The objective in this paper is to propose an optimal PI controller, which for any wind-speed profile can capture the maximum power. The proposed method has two stages (Figs. 5, 6): In the first stage, the PSO algorithm is applied to derive a pair of PI gains for some wind speeds (Fig. 5). In the second stage, the data derived in the first stage are used to tune the membership functions of a one-input two-output fuzzy system. This fuzzy system is used to give the optimal PI gains in each wind speed (Fig. 6).

Fig. 5

Block diagram of the proposed controller in stage 1: preparing optimal data for training FLS (an off-line procedure)

Fig. 6

Block diagram of the proposed controller in stage 2: using the trained FLS by the data derived in stage 1 to control wind turbines for any wind-speed profile

Figure 7 shows the desired λ and C _p versus wind speed in both partial- and full-load operational regions. Here, the focus is on partial-load region. It can be seen from Fig. 7 that at the beginning λ is chosen larger than the optimal value, since the abrupt change in the generator speed causes a bump in torque signal and thus may lead the generator into the motoring mode.

Fig. 7

λ and C _p curves for WT model

The wind speed is assumed in the interval [3,11.3] in the partial-load region. Since the measurement of w _r is with considerable noise in practice, we use the measured w _g to derive w _r with desirable accuracy as w _r  = w _g /η. The following cost function is used for PSO algorithm:

$$ C = \int\limits_{0}^{T} {\left| {\frac{{w_{g} (t)}}{\eta } - \frac{{v(t) \times \lambda_{\text{opt}} }}{R}} \right|{\text{d}}t} $$

(19)

where T denotes the total simulation time and should be selected by the designer, and w _r(opt) is derived using (3) as follows:

$$ w_{{r({\text{opt}})}} = \frac{{v\lambda_{\text{opt}} }}{R} $$

(20)

The optimal PI gains for some wind speeds are obtained using the PSO algorithm.

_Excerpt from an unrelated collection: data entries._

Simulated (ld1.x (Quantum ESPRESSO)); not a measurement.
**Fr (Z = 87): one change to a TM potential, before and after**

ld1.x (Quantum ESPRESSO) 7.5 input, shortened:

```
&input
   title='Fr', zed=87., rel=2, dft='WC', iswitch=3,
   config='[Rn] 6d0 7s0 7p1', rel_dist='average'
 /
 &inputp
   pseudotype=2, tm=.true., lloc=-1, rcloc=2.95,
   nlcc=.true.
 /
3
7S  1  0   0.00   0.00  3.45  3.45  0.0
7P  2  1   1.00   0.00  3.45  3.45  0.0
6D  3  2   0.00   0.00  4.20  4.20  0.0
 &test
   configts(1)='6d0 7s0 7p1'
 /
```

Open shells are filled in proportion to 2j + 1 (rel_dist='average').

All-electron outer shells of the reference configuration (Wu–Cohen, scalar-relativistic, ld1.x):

In the second stage, depicted in Fig. 6, the data derived by PSO are used to make the fuzzy logic system called FLS. The input membership functions of the FLS, as shown in Fig. 8, are chosen Gaussian with centers at wind speeds [3, 3.5, 4, 4.5, 5, 6, 7, 8, 9, 10, 10.8, 11.3]. The output membership functions can be any type of membership functions with centers at optimal Kp’s and Ki’s for different wind speeds. Using singleton fuzzifier, center average defuzzifier and product inference engine, the optimal Kp and Ki are obtained from the fuzzy system for each wind-speed profile in the partial-load region.

Fig. 8

FLS input membership functions

In order to decrease the torque fluctuations that are usually caused by fast variations in wind speed a low-pass filter (LPF) is used to filter the optimal rotor speed. This is because, due to (2) and considering a constant TSR, the fast variations in wind speed causes fast variations in optimal rotor speed, which thus leads to torque fluctuations. Thus, the optimal rotor speed is filtered using the following second-order low-pass filter (LPF):

$$ H(s) = \frac{1}{{\alpha^{2} s^{2} + 2\alpha s + 1}} $$

(21)

where s is the Laplace variable. In order to avoid the attenuation of the filtered optimal rotor speed from the original optimal rotor speed, α should be chosen small enough. In this paper, it is chosen as 0.01. This gives a smoother optimal rotor speed, thus a smoother torque signal.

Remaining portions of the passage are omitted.